The Canadian Radio-television and Telecommunications Commission (CRTC) has announced a significant ruling that will allow the country’s three major telecom companies – Rogers, Telus, and Bell – to share each other’s fibre-optic networks. This decision will enable them to sell high-speed internet and other services outside of their traditional territories. The ruling follows a federal government request for the CRTC to reconsider its initial decision from November 2023.
That decision mandated access to existing fibre-optic networks in Ontario and Quebec to foster competition. The CRTC’s final decision, issued last August, expanded this mandatory access nationwide. The goal was to boost consumer choice and service innovation.
Telus, which has developed extensive fibre-optic infrastructure in Alberta and British Columbia, has already started offering high-speed internet services in Ontario and Quebec. They are paying a wholesale price to use networks built by competitors. Richard Gilhooley, Telus’s director of public affairs, said, “This decision marks a significant step toward fostering greater competition, affordability, and innovation for millions of Canadians.”

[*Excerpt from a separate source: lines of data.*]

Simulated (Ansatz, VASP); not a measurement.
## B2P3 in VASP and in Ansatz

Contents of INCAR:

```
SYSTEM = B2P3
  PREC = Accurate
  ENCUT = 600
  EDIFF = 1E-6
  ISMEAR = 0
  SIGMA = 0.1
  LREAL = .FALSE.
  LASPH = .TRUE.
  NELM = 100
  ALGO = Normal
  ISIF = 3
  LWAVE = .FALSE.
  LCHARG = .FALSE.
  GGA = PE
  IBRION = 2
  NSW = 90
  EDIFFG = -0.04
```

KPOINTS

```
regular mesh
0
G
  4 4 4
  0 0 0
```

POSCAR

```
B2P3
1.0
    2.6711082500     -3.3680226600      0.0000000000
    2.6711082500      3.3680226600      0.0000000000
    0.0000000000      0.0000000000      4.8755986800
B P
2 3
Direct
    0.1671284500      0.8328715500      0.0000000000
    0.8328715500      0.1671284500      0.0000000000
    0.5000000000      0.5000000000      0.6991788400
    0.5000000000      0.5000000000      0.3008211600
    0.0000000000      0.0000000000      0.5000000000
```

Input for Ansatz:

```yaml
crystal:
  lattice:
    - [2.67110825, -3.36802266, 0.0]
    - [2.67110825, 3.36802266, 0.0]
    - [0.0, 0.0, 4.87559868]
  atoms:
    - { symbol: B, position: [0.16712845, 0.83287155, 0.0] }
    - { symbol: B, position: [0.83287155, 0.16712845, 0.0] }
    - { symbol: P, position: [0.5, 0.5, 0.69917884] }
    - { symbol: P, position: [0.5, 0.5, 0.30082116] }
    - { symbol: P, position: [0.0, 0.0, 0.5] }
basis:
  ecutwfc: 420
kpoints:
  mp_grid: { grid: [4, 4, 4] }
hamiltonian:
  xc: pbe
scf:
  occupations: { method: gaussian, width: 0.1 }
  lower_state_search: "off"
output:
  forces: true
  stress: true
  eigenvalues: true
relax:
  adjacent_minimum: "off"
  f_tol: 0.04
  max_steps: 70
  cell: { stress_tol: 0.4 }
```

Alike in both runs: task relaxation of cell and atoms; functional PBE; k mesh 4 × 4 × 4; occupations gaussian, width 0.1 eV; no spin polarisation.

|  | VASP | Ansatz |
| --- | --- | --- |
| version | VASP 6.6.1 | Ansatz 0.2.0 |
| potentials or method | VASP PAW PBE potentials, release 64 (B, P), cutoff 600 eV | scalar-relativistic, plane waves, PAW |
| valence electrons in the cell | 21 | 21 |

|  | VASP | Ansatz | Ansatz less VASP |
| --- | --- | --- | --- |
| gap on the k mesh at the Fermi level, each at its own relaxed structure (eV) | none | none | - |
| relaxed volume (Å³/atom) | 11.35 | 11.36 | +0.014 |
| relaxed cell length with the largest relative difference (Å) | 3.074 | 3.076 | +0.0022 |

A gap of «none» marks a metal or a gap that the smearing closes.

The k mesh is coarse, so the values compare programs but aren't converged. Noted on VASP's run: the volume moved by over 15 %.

However, the ruling has sparked concerns among smaller internet providers.
Paul Andersen, chair of the Competitive Network Operators of Canada (CNOC), expressed worry that smaller players could be driven out of the market. “We’re concerned that smaller players who’ve already been hampered by delays in getting access to fibre will slowly be eliminated,” he said.
Major telecoms to share networks
Andersen noted that large companies might bundle services to offer more competitive pricing, which smaller Internet-only companies can’t match. Bell Canada and other independent regional providers have echoed these concerns. They argue that the access could stifle investment in broadband.
The CRTC countered that consumer benefits from access by large incumbents outweighed any adverse impact on investment. Despite these worries, the CRTC reiterated that changing the temporary decision would not serve the public interest. It has received requests to review its final August decision and plans to complete this review by the summer of 2025.
Regional telecommunications company Cogeco also expressed frustration at the continued delays in finalizing the wholesale regime. “At a time of growing economic uncertainty, Canada cannot afford inaction on policies that directly impact competition and consumer choice,” Cogeco stated. The company emphasized the need for swift measures to ensure regional players can continue providing Canadians with more options and better services.
The industry’s smaller players and large incumbents alike await the CRTC’s next steps, slated for a mid-2025 completion. For now, the sharing of fibre-optic networks among the big three is set to continue, marking a notable moment in Canada’s ongoing efforts to balance competition and innovation in the telecom sector.